The routine begins at step 100 when the vehicle is started or the ignition is keyed on to provide battery power to the vehicle accessories. From step 100, the routine passes to step 102, where memory locations in RAM 34 that are used to store touch event data (i.e., event memory) are cleared for initializing the routine.

After step 102, the routine passes to step 104 where an internal software timer is initialized by setting the value of the variable TIME equal to zero. It will be understood, the once initialized, the value of the variable TIME will increase in proportion to elapsed time, until TIME is reset to a zero value by the routine again passing through step 104.

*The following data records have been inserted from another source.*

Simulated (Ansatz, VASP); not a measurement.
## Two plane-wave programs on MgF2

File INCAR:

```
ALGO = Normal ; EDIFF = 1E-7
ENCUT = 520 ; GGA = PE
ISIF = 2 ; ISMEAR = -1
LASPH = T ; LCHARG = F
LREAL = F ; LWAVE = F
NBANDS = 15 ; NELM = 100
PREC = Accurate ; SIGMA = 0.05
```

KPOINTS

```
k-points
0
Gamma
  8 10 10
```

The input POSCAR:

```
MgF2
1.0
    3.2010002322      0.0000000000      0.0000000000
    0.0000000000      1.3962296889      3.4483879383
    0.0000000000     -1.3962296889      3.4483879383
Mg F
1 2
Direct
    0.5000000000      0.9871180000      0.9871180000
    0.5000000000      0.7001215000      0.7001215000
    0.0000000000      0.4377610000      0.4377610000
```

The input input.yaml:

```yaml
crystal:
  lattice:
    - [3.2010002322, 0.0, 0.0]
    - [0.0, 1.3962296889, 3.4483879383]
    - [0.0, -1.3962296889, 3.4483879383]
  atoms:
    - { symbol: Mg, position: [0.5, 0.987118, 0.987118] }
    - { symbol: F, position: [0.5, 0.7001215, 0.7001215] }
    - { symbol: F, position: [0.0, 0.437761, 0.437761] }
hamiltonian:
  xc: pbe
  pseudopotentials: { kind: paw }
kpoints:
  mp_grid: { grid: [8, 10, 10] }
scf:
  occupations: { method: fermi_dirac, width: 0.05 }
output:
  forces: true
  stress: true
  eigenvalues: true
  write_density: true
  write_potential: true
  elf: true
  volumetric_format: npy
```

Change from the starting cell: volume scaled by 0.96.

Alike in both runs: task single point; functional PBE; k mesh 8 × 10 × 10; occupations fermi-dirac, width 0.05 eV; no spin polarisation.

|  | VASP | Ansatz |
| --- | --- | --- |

From step 104, the routine then passes to decision step 106, where the routine detects whether a new touch event has occurred. If for example, the vehicle occupant touches the touch receptive field 12 (for example at point P in FIG. 1), the occurrence, and location of the point of contact are communicated by TRF controller 26 to the I/O circuitry 28. By sampling this information, CPU 30 then determines that an initial touch event has occurred and the routine passes to step 108. If the occupant has not touched the touch receptive field 12, then no initial touch event will be detected by CPU 30, and the routine will returns to step 104. The routine will continue executing steps 104 and 106 until a new initial touch event is detected.

In the description that follows, a touch event will be understood to generically include any event detectable by the touch receptive field 12 such an initial touch event; a hold event, a drag event, a release event and other events that will be subsequently be described.

When the occurrence of a new initial touch event is detected, the routine passes from step 106 to step 108, where the type of the touch event (touch, hold, release, etc.), the location (or locations of corresponding multi-touch events), and the corresponding value of TIME provided by the software timer, are stored as touch event data in the event memory section of RAM 34.

The routine then passes to step 110, where a decision is made as to whether a touch command has been initiated. This is accomplished by the CPU 30 scanning the stored touch data entries, and determining whether a predetermined sequence of touch events such as initial touch and release events, initial touch and hold events, initial touch and drag events, or other defined events have occurred, which indicates the initiation of a defined touch command. If such a defined touch command has been initiated, the routine passes to step 112. If such a defined touch command has not yet been initiated, the routine passes to step 120.

A detailed description touch commands and different touch events defining such touch commands will be provided in the subsequent description associated with FIGS. 4A and 4B. For purposes of the present discussion, it will be assumed that the particular touch command under consideration is defined by an initial touch event, followed by hold event occurring at the same location for at least a predetermined period of time (a defined initial hold time), further followed by a release event, thereby defining what will be referred to hereinafter as a touch-hold-release touch command. If only the initial touch event has occurred (without the hold event) at step 110, insufficient information will exist for CPU 30 to identify the initiation of the touch-hold-release touch command, so the routine will proceed to step 120.

At step 120, a determination is made as to whether a next touch event has occurred (i.e., the hold event). If the occupant has not yet held the initial touch for at least the defined initial hold time, no next touch event will be detected and the routine will proceed to step 122.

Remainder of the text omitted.